Joran van der Sloot, who pleaded guilty Wednesday to the 2010 murder of a Peruvian woman he met at a Lima casino, was sentenced on Friday to 28 years in prison. He was also fined nearly $74,000 by the three-judge panel.
While the lengthly list of charges was read in court, van der Sloot, wearing a greet T-shirt and sweating, hung down his head. Earlier, he told the court he was “truly sorry” for the killing of 21-year-old Stephany Flores and said that he had initially wanted to “confess sincerely” for his crime.
His murder victim, Flores, was killed five years to the day after the American teen Natalee Holloway disappeared in Aruba, a case in which van der Sloot remains the prime suspect.
In court on Wednesday, van der Sloot told the panel of three judges who would decide his fate, “I want to plead guilty. I truly am sorry for this act. I feel very bad.”
By admitting his guilt, it was believed the 24-year-old was hoping for a reduced sentence rather than the 30-year sentence being sought by prosecutors. Peru does not have the death penalty or life sentences.
The Dutch playboy’s lawyer, José Jimenez, said that his client killed Flores, the daughter of race car driver and businessman Ricardo Flores, because of “extreme psychological trauma” after being “persecuted” over the disappearance and possible murder of Holloway, “something he says he never did and for which no evidence at all exists.”
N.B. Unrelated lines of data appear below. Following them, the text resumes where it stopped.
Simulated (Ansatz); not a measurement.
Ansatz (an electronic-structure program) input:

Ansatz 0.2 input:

In a separate legal decision due on Thursday, a judge in Alabama declared that Holloway was legally dead. In September, the court ruled that her father, Dave Holloway, had made the legal presumption that she was dead. Since then, said his attorney, no evidence has surfaced to prove otherwise.
Reaction from Natalee’s Mother
“He’s tortured, tormented and taunted [Natalee’s mother] Beth Holloway for six-and-a-half years and toyed with her emotions nonstop about what fate fell to her daughter with absolutely no remorse, and now seeks to use that as a basis to mitigate his prison time for brutally murdering another young woman,” Beth Holloway’s attorney, John Q. Kelly, tells PEOPLE. “It’s rather incredible.”
In the days before he traveled to Peru, van der Sloot collected $25,000 from Beth Holloway for information about Natalee’s whereabouts in one of several shifting accounts. That information proved false, prompting U.S. federal officials to bring extortion and wire fraud charges against him.
Once van der Sloot was sentenced in Peru, the U.S. Attorney’s Office in Birmingham, Ala., could begin efforts to bring him to trial in the States, where any punishment could be tacked on to prison time for the Peru murder to be served here or abroad, said Kelly.
“You want to make sure the witnesses and evidence are fresh,” the attorney said of the U.S. criminal charge. “That’s why you want to proceed immediately.”